There have been several big snowfalls in a row this winter. I came home from a rare Sunday spent at the office and could barely get the car into the driveway.
I didn’t want to shovel. The teens were occupied, hanging out with their cousins; my wife wanted to nap. I wanted to spend some overdue quality time with the toddler. But I needed to clear the driveway so we could park two cars in it. Could I get two birds with one stone, maybe?
“Come help me shovel,” I said to her, and she eagerly agreed. She loves being outside, no matter what the weather is.
We got out my big shovels and her toddler-sized pink shovel, a hand-me-down from her siblings. She started off right next to me, but eventually drifted off and started digging into the snowbank, mining for ice crystals and pulling out interesting chunks as she went. I smiled. I did that when I was little.
I needed to shovel the path to the house, and wouldn’t be able to keep an eye on her in her mine. I invited her to come clear off the little table and chairs we keep on the path. She brushed them off with her mittens as I worked my way up the path. The snowbanks got higher and higher.
As I moved the now-cleared table and chairs away to shovel underneath them, I wondered idly why I bothered keeping them out during the winter. As soon as the table and chairs were back in place, she scrambled up onto the chair and sat there swinging her legs, grinning around at our work. Ah, I thought. That’s why.
The job was done. It had been an hour since we came out and her very rosy cheeks were telling me it was about time to pack it in. I asked her if it was time to go in for a hot chocolate, and she readily agreed. We put away our shovels as the snow started to fall again.
We started up the path only for her to flop down in the snowbank after a half-dozen steps. She looked up at me, a cheeky smile on her rosy face. I smiled back, not quite sure what she was playing at.
“Taking a break?”
“No,” she said dreamily. “I’m just lying down in the snow.”
I watched her for a moment, starfished in the snowbank, looking up into the grey sky with wonder in her eyes. Then I shrugged and plopped down next to her.
The fresh snow cradled me, softer than our mattresses, softer than the couch, softer than pillows. I was perfectly supported, almost floating in the snow. Like when you hear people describe floating in the Dead Sea; entirely, impossibly buoyant. And the snowbank insulated us equally from the slight wind and the noise from the street. The world simply fell away.
I was not entirely ready for the experience of just lying down in the snow.
She was still looking into the sky and so I followed her gaze. Snowflakes drifted gently down around us, falling toward us. Our home was warm and big and close and beyond it was a smooth, unblemished sky, and everywhere in between the fluffy, delicate snowflakes danced. I looked over at her.
“Baby, this was a really good idea.”
“Mhm,” she agreed, nodding confidently. A snowflake landed on her lip and she licked it off, grinning.

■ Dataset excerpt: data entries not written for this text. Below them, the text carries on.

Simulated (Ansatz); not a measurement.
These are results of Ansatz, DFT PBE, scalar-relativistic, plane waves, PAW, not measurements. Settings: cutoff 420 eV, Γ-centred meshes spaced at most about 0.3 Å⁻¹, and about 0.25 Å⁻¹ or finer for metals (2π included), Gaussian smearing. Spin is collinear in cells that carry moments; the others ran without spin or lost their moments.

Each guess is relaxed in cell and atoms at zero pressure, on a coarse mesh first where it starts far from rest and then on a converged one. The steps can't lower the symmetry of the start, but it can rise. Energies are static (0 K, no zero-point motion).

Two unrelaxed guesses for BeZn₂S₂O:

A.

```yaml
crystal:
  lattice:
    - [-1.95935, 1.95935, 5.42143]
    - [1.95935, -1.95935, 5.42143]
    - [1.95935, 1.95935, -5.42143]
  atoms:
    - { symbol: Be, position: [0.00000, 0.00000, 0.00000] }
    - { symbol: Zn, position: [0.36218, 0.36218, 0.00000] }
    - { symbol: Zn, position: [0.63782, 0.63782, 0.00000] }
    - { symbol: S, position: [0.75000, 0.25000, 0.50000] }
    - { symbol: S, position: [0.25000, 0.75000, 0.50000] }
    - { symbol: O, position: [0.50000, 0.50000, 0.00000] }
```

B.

We watched the snow fall for a while, making chitchat, enjoying the way that the world had disappeared and it was just the two of us, side by side, in our cold, soft bed.
When we finally got up, we left our impressions in the snow, hers and mine. Mine was bigger; hers, barely perceptible, as little as she was. But, I thought as we kicked the snow off our boots to head inside, the impression she left that day was far, far deeper. And it would be felt long after the season changed and the snow melted away.
As always, folks, paddle your own canoe.